Foreign investors inject close to ₹20,000 crore into India equities market in May

Representative image

The Indian stock market has come a long way since January, which saw foreign portfolio investors (FPIs) pull out a staggering ₹78,027 crore. Five months later, FPIs turned net buyers, bringing in ₹19,860 crore to the nation’s equities market in May 2025.

The reversal has been steady. From ₹78,027 crore pulled out in January, it reduced to ₹34,574 crore in February, and ₹3,973 crore in March. In April, positive momentum returned to the markets with ₹4,223 crore of net investment.

But market watchers also warn about inflated valuations. According to V.K. Vijayakumar of Geojit Investments, if valuations are stretched, FPIs might sell at higher levels despite their continued inflow into India.

The inflow in May brought the net year-to-date fund outflow below ₹1 lakh crore, shrinking it to ₹92,491 crore in 2025 till date. Investment in debt general limit also rose, with FPIs injecting ₹19,615 crore during the month.

A combination of factors, including mounting expectations of an interest rate cut by the US Federal Reserve, US inflation data, India’s GDP growth exceeded estimates, healthy earnings seasons, and certain policy pushes made the nation’s market more attractive to foreign investors.

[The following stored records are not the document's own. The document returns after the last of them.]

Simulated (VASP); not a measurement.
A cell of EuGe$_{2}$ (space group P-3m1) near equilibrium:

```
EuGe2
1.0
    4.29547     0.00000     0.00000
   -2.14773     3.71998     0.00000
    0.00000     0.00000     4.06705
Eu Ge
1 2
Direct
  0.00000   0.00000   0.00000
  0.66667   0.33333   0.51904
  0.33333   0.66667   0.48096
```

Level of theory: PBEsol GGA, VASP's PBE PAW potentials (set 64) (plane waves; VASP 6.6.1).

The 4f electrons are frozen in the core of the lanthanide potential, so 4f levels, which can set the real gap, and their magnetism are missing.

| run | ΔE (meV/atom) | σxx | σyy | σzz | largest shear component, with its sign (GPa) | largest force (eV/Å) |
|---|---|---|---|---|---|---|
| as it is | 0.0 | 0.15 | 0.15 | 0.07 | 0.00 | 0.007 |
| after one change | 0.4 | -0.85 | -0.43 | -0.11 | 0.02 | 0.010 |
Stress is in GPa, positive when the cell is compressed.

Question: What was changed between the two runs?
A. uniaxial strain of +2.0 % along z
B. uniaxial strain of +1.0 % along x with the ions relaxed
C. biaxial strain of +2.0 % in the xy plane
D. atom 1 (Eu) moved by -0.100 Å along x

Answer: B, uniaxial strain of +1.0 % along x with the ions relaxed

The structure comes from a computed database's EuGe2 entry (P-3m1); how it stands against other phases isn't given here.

“Global macros like declining dollar, slowing US and Chinese economies and domestic macros like high GDP growth and declining inflation and interest rates are the factors driving FII inflows into India,” Vijayakumar added.

India recently became the fourth-largest economy in the world, surpassing Japan. The official economic data that was released in the past week of May 2025 saw India’s GDP growth at 7.4 per cent in the January-March quarter, helped by a bump in private consumption and steady growth in construction and manufacturing.